I’m not saying Stewart is wrong because he’s not liberal enough, I’m saying his world view is fundamentally different from that of most liberals. Stewart’s critique is about process, not outcomes. Very few liberals give FDR bad marks for bullying the Supreme Court into not gutting the New Deal during the 30’s or LBJ for twisting arms to pass civil rights legislation and expand the welfare state, because they really wanted those outcomes. Stewart would have seen that as wrong no matter what happens.
That’s a worldview that’s pretty different than mainstream liberalism.
I agree. The job of a comedian…well, I suppose it’s to make people laugh, but you could definitely say it is also to poke fun at hypocrisy. You might even say it’s job is to comfort the afflicted and to afflict the comfortable! And because that is his job Jon Stewart does generally help the liberal side. All he has to do is play a clip of some obnoxious politician saying “X is terrible!” then pull that face of his and play another clip of the same politician a year earlier saying “X is wonderful!” This is why, when conservatives… Read more »

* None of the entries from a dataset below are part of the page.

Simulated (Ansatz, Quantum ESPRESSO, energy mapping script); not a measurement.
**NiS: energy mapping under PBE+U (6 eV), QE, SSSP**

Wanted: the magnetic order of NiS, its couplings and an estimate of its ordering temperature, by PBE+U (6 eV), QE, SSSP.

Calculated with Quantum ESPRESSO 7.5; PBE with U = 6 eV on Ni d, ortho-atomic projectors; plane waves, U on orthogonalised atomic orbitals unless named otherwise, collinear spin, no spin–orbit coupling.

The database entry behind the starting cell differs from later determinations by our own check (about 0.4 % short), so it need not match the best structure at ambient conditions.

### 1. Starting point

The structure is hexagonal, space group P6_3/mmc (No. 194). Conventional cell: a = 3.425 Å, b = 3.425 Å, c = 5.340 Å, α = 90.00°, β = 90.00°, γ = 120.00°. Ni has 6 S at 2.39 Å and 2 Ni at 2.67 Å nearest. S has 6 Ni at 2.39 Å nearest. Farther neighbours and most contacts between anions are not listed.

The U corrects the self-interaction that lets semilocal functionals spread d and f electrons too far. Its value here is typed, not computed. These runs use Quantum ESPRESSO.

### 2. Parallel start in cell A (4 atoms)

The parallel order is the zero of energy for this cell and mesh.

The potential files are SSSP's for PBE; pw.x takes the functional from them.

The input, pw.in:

“When asked in interviews what the biggest problem in American politics is, Stewart often says “corruption,” not the concerns of any of the major parts of modern liberalism”
And this is why he is a hero. If you tie yourself to a Liberal or Conservative viewpoint, it’s like living life with only a left hand or a right, increasingly unable to see an un-tinted reality, and unable to think critically about real problems.
Which is why the increasingly blatant Liberal tone coming out of GMP is rendering it more and more useless to me a source of valuable opinions.
He is far better than Bill O’Reilly. I love the way Stewart tore apart that woman who was fighting against the Affordable Care Act. She had to leave her job because of her humiliation.
Agree with you that Stewart is not an across-the-board Liberal – that is, as non-Liberals define us.
But he IS a liberal as most of US define ourselves: Not so scary-radical, very much in-tune with morality and ethics, and patriotic. How many times I sat and watched him speak to something that liberals, often the victims of our own self-imposed anger, rarely get to present to the world a point of view about, and said, “Yes. Yes! YES!”.